Article summary
You know and use personas for a majority of your projects, but I’m here to tell you that you may have missed a category of user. A very important one. A not-so-friendly one.
Users Who Mean Harm
Let’s pretend you’ve created a beautifully functioning and user-friendly app. It’s living and breathing in the world when, BAM! An unfriendly, nay malicious, user begins threatening your ecosystem by attempting to scam your users or utilize your service for wrongdoing.

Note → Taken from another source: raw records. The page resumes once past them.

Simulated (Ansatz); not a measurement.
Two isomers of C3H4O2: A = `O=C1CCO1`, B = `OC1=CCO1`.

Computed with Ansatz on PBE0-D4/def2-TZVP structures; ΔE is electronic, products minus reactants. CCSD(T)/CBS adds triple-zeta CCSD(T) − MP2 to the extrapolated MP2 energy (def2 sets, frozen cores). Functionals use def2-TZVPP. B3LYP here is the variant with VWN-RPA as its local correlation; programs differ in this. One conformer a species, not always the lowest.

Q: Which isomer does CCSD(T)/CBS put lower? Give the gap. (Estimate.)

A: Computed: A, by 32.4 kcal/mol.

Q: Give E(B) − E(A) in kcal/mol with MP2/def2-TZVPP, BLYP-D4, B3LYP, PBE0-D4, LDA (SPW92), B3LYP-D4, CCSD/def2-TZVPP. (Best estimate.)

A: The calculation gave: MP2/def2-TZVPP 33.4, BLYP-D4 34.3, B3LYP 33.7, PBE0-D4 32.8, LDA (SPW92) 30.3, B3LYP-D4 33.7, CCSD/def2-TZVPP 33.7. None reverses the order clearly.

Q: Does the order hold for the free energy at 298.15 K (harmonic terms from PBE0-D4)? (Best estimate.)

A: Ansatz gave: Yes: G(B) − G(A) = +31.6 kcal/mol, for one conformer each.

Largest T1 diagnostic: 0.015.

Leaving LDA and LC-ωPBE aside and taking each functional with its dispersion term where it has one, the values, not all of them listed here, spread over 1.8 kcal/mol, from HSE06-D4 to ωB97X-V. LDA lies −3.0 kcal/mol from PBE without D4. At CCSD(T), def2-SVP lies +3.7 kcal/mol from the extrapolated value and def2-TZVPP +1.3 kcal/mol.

But who are these dark evil-doers? Here are a few examples:
- Fraudsters – Those looking to scam users from money or identity details
- Terrorists – Those looking to use your service to purchase unsavory goods, transfer sensitive information, or obtain illegal materials
- Predators (Sexual or Abusive) – Those looking to use personal information to stalk, assault, or hurt others
Think I’m being dramatic or extreme with these examples? These are real users, and I’ve worked with clients who have dealt with some from each category. And though they might not be as numerous as your “light” users, they can inflict the most damage. It’s a sad, but true, reality.
If you thought the tech industry grew quickly, take a peek at the fraud “industry.” Companies are struggling to keep up with ever-changing techniques that fraudsters use to score your information. And it’s not just information that’s being lost. It’s millions of dollars, personal property, and at times, human dignity.
One of the biggest pain points is that every time a new roadblock is built, fraudsters find another workaround. Oh, and Merry Christmas! Fraud increases by 20% every holiday season. Santa is not pleased.
The good news is that you can prevent fraud from happening even before launch with a process you already know. You’re going to build user personas and flow maps like you always do, but this time, you’re going to consider including villainous users.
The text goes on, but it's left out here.